Stratified split. Positives and negatives are split independently into train and validation fractions (default val_fraction = 0.2) so that the positive rate is preserved on both sides. Shuffling uses a fixed seed (default 42) for reproducibility.
Optional class-balance control. Because the raw training set is extremely imbalanced (positive rate typically ≤ 1 %), the caller can pass neg_pos_ratio to subsample negatives independently on the train and validation splits. The default is None (keep all negatives); the results chapter documents the ratios used for each re-ranker iteration.
Optional per-sample weighting. When sample_weight is provided (for example, the Information Accretion of each GO term), the weights are attached to both the training and validation datasets so that high-weight samples contribute more to the LightGBM loss. This lets the re-ranker be trained directly against the IA-weighted Fmax metric used in CAFA Evaluation Protocol.
LightGBM training. The Booster is trained with the default hyperparameters below, merged with any overrides passed in the params argument. Early stopping is enabled on the validation split.
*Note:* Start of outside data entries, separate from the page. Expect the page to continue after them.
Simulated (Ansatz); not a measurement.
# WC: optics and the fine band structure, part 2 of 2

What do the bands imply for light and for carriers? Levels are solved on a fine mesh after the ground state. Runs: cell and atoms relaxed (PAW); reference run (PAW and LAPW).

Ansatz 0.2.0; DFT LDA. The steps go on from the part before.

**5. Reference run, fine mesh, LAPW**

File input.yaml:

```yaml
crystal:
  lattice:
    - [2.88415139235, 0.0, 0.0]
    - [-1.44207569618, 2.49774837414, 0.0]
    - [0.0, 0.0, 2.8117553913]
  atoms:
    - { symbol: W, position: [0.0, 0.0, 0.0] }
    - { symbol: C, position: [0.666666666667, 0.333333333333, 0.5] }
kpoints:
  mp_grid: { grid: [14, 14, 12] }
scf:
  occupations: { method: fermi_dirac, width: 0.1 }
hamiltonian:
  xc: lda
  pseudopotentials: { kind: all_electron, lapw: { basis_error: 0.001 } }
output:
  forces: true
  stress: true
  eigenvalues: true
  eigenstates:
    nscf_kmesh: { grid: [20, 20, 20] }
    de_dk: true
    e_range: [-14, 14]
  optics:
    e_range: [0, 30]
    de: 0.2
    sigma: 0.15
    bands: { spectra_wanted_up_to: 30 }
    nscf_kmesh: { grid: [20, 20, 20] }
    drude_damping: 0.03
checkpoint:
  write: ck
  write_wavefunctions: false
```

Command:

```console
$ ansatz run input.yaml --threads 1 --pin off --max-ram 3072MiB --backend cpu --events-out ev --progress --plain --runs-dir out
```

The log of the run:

LightGBM default hyperparameters¶
Parameter	Default	Notes
`objective`	`binary`	Binary classification.
`metric`	`["binary_logloss", "auc"]`	Both are reported; early stopping uses the first metric.
`boosting_type`	`gbdt`	Standard gradient-boosted decision trees.
`num_leaves`	`31`	LightGBM default.
`learning_rate`	`0.01`	Low LR + early stopping; see `num_boost_round`.
`feature_fraction`	`0.8`	Column sub-sampling per tree (reduces overfitting).
`bagging_fraction`	`0.8`	Row sub-sampling per boosting round.
`bagging_freq`	`5`	Apply bagging every 5 iterations.
`seed`	`42`	Fixed for reproducibility.
`num_boost_round`	`1000`	Maximum boosting iterations.
`early_stopping_rounds`	`50`	Stop if validation logloss does not improve for 50 rounds.

Validation metrics ¶

After training, the validation set is scored and the following metrics are written to RerankerModel.metrics as a JSONB dict:

best_iteration: boosting round at which early stopping triggered.
val_auc: ROC-AUC on the validation split.
val_logloss: binary logloss at the best iteration.
val_precision / val_recall / val_f1: computed at the p ≥ 0.5 decision threshold. These are reported for quick inspection but are not the primary objective: the re-ranker is ultimately scored through the full CAFA evaluation pipeline (CAFA Evaluation Protocol), which uses IA-weighted Fmax per (category, namespace) cell.
train_samples / val_samples: row counts after any negative subsampling.
positive_rate: fraction of rows with label == 1 before any subsampling.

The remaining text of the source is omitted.